Making an Authorizing Decision When It Matters
Authorizer decisions are rarely simple and always present risk.
When deciding whether to authorize a new charter school to open, an authorizing team is required to comb through an intricate plan to reveal the presence of essential details and to assess whether the team of educators possesses sufficient experience to complete the plan and open a high-quality school for students, families, and the greater community …not simple at all.
So how do authorizers make the right decision when the information is complex and when the outcome really matters? Formal decision-making policies and frameworks can make the process and the final decisions more comprehensive, more consistent, and more credible.
What is a decision-making policy and framework?
A decision-making policy defines the goals of every decision, the standard, the criteria upon which decisions will be made, and the consequences of decisions. A decision-making framework (used in tandem with the policy) is a guide that helps decision makers put the policy into action and make decisions in alignment with the policy. The establishment and use of these tools helps an organization function with consistent fidelity to its mission, and protects it from public scrutiny by ensuring that decisions affecting schools and students are made with transparency, in accordance with guiding principles.
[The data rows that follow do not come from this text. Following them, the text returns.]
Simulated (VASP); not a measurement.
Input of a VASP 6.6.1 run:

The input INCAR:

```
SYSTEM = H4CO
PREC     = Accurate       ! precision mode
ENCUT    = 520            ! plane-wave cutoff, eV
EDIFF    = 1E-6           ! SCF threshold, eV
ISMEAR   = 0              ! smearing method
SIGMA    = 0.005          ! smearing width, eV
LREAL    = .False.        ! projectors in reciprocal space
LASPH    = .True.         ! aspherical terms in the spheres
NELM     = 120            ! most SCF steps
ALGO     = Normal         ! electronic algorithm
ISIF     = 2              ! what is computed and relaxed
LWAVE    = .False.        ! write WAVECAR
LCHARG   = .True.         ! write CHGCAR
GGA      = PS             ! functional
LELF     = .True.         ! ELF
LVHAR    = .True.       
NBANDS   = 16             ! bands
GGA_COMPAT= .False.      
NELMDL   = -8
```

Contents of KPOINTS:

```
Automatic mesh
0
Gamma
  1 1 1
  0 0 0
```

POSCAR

Decision-Making at SUNY Charter Schools Institute
The SUNY Charter Schools Institute in New York publishes its charter renewal policy and benchmarks online for anyone—school leaders, charter operators, the general public—to read in full. These documents explain the role of the SUNY Trustees in deciding whether to renew a school’s charter, the standard of success a school must meet, and what happens if a school does not meet expectations.
What makes a decision-making policy and framework effective?
Evidence-based criteria. A successful decision-making policy and framework are evidence-based and comprehensive, meaning that they examine multiple factors—both quantitative and qualitative—and utilize multiple sources of information.
Wiggle room. The policy must leave room for some discretion in extenuating circumstances. An atypical school, for example, should be evaluated on student outcomes but should not be penalized for innovative approaches that were not considered upon the drafting of policy documents and decision-making frameworks.
Access and availability. Strong policies and frameworks are built in advance and made available to all stakeholders. If a district or authorizer tries to plan and implement a framework at the same time, they risk damaging the public perception of their decisions because schools and operators may (rightfully) protest that they were unaware of the expectations or did not have enough time to meet them.
The benefits of establishing a decision-making policy and framework are rooted in transparency.
Improved processes. Transparency ensures that everyone understands the expectations and can work to meet them. When charter school leaders and operators understand the exact expectations they must meet, they can design the school and monitor its progress to meet the requirements.
Protection and credibility. Transparency builds trust and makes the decisions more credible. When parents and community members can see that a school is being closed because it did not meet certain expectations, the decision is easier to accept (and support).
Fidelity to established principles. Transparency makes processes more consistent and less subjective. When new staff members join the authorizing team, they can make decisions in a way that is consistent with the organization’s agreed-upon intent.
Effective Decision-Making in Action
SUNY Charter Schools Institute’s decision-making framework anticipates nuances and balances high standards with discretion. Without relying on a points system, the framework weighs qualitative and quantitative evidence. If a school has met all quantitative student outcome goals, the school’s qualitative indicators carry less weight. But, if a school has a mixed record of quantitative student success, SUNY Trustees are prompted to look much more closely at qualitative indicators.
As a long-term partner to SUNY, SchoolWorks has helped the Institute evolve and refine its oversight processes to more efficiently collect information about school performance through enhanced tools, staff training, and on-site implementation feedback.
Where to Begin
Decision-making policies and frameworks are critical to fostering transparency, consistency, and credibility in high-stakes decisions. The design process begins with an evaluation of existing tools and policies, proceeds with guided stakeholder input, and culminates with tools and policies that create efficiencies, ensure consistency, and provide invaluable ongoing protection for the organization. And the best reward for this effort? A high-quality framework that frees the organization’s decision makers from the emotion and politics inherent to its decisions.
As former Secretary of State George C. Marshall once said, “Don’t fight the problem, decide it.”